Tuesday, October 9, 2007

The Romney Plan

If you are an investor or just a dabbler in the market, a statement made by Mitt Romney the other day ought to get your attention.

Romney stated "When I am President, the capital gains and dividend tax rate for middle class American's will be reduced to zero". The ramifications of that are huge. If you own stocks in companies like Altria (MO) or Citigroup (C), wouldn't it be nice to have a 15% increase in your dividend check? If you have held them for less than a year, that instant jump would be a sweet 28%.

The question that now begs to be asked is, who is the middle class? In the Romney plan , middle class is defined families with less than $200,000 in taxable income. That covers a huge swath of people. The reasoning is simple. Savings and investment is done with monies that were already taxed. By taxing them again when they are returned in the form of dividends is "double taxation"? What this tax rate would do is encourage savings in people who ordinarily would not save. It also would push those already investing and saving to increase that activity.

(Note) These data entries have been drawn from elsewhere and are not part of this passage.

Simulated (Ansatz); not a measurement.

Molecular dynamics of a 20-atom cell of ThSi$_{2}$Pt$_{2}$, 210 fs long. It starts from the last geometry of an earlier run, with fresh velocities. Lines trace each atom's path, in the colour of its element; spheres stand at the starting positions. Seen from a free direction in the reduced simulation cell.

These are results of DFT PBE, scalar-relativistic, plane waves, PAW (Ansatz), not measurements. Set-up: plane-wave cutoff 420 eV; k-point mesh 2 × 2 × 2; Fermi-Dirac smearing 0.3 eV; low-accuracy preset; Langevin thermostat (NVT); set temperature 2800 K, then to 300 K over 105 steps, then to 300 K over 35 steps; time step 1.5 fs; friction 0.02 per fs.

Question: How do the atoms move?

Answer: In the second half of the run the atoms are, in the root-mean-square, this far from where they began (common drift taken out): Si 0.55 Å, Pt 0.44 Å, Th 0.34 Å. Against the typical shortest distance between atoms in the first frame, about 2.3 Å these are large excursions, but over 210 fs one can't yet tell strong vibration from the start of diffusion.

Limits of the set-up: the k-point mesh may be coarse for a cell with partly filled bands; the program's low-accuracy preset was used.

Now the naysayers will say it will be too big of a draw on the treasury and the gov't will just raise taxes in other areas to offset the loss here. If one thing has been proven is that cutting taxes on people has always lead to increasing revenues to the gov't. The reason is simple, cutting taxes increases economic activity. Currently we are experiencing before unseen revenues flowing into our gov't coffers. The problem has never been a "we do not have enough money" scenario but "we spent too much".

Romney's track record in Massachusetts is one that no other candidate can match. He increased revenues, decreased taxes and did them both working with an overwhelmingly Democratic legislature. If he can manage to get thing accomplished in the "blue-est of blue" states, working with the other party in a Congress that only has a narrow majority will be easy.